The housing slump is all the fault of “unscrupulous” lenders and brokers, while defaulted home borrowers were just “unsuspecting” victims – according to the September 10 “World News with Charles Gibson.”
“[R]ecord numbers of housing foreclosures have economists worried that mortgage problems could lead to a recession,” Gibson said. “The foreclosures have put a spotlight on the practices of lenders and brokers who are in hundreds of thousand of cases, putting people in homes they can't afford.”
As the word “recession” is cropping up more and more in the media, more stories are reporting extreme cases as typical of the housing crunch.

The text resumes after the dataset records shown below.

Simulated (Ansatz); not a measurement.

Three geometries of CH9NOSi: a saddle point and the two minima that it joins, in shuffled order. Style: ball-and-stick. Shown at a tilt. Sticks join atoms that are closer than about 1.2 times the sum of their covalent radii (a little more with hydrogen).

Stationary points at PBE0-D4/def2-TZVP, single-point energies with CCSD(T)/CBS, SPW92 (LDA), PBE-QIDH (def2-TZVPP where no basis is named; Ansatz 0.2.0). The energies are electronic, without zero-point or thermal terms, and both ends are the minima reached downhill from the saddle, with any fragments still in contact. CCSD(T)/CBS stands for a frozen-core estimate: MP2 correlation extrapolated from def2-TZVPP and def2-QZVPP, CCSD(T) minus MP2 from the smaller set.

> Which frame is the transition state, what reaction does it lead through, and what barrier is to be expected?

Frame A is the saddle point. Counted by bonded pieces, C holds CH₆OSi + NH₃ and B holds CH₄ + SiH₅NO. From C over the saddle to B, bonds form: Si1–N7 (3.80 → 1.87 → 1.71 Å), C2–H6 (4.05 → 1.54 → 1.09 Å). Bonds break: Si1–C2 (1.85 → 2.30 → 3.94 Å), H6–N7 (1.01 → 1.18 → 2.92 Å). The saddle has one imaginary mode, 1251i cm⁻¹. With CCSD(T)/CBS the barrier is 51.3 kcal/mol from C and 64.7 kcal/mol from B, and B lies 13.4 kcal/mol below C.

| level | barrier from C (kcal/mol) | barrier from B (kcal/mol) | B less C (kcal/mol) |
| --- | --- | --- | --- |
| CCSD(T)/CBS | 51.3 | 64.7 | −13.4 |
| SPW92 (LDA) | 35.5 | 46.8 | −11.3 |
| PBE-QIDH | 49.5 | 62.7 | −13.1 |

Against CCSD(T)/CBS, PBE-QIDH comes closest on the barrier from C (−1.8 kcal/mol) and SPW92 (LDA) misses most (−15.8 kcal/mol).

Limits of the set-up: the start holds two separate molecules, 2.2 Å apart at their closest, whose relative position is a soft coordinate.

Back in June, ABC News posted a Web site seeking mortgage hardship stories explicitly for use in their news reports.
“Did you stretch to buy a home in the past few years – thanks to low interest rates, and good deals on loans – and you now find yourself falling behind in the monthly payments?” the site asks. “Did you get a teaser loan or an adjustable rate loan and as the payments have increased, you find it harder to pay the bill?”
One way or another, ABC found some people in strange circumstances.
“Donna Pearce is already four months behind on her high-interest loans from New Century Financial,” ABC correspondent Betsy Stark said. “She says New Century, now bankrupt, got her into the loans by lying about her income.”
New Century Financial filed for Chapter 11 bankruptcy in April 2007 because of its lending practices. In other words, the company has been punished by the marketplace. But there was lag time between Pearce agreeing to her home loan and when she realized she could no longer to afford to make her payments.
“After all of this blew up in my face I realized that they falsified my income,” Pearce said. “It stated I made way more than I actually make.”
The income reported on her mortgage application was $5,500/month. Pearce, a nanny, makes only $2,100. The ABC report placed the blame on solely “unscrupulous lenders” and none of the blame on Pearce – for trying to get a mortgage on that salary.
Liberal Connecticut Attorney General Richard Blumenthal (ranked the worst attorney general by the Competitive Enterprise Institute) was also on hand, asked by Stark if it was fair to say that “a disturbing number of home buyers were victims of fraud.”
“No question that these practices were fraud,” Blumenthal said.
While some lenders have misled consumers, Stark’s story made it seem as though many lenders were unscrupulous and perhaps even more government regulation was needed.
Stark found another home buyer who had gotten in over her head. Abigail Balderama, a California homeowner who lives on a fixed income and cares for her disabled husband, bought a home she is struggling to make payments on.
“We thought we were getting a good deal,” said Balderama.
The ABC report showed a letter where Balderama was offered a fixed rate of a little more than 1 percent for five years, but the interest rate increased to 7.8 percent after just one month. But, even though this anomaly could be handled in a civil court, the Stark report suggested such practices were rampant throughout the “loosely regulated mortgage industry.”
With extreme examples, ABC and other networks have downplayed the bad judgment exercised by borrowers who got in over their heads. Reports also have downplayed the fact that some of the lenders who made the ill-advised loans are victims of the market and are no longer in business. CNN, CBS and NBC have all given these types of one-sided reports throughout the housing downturn.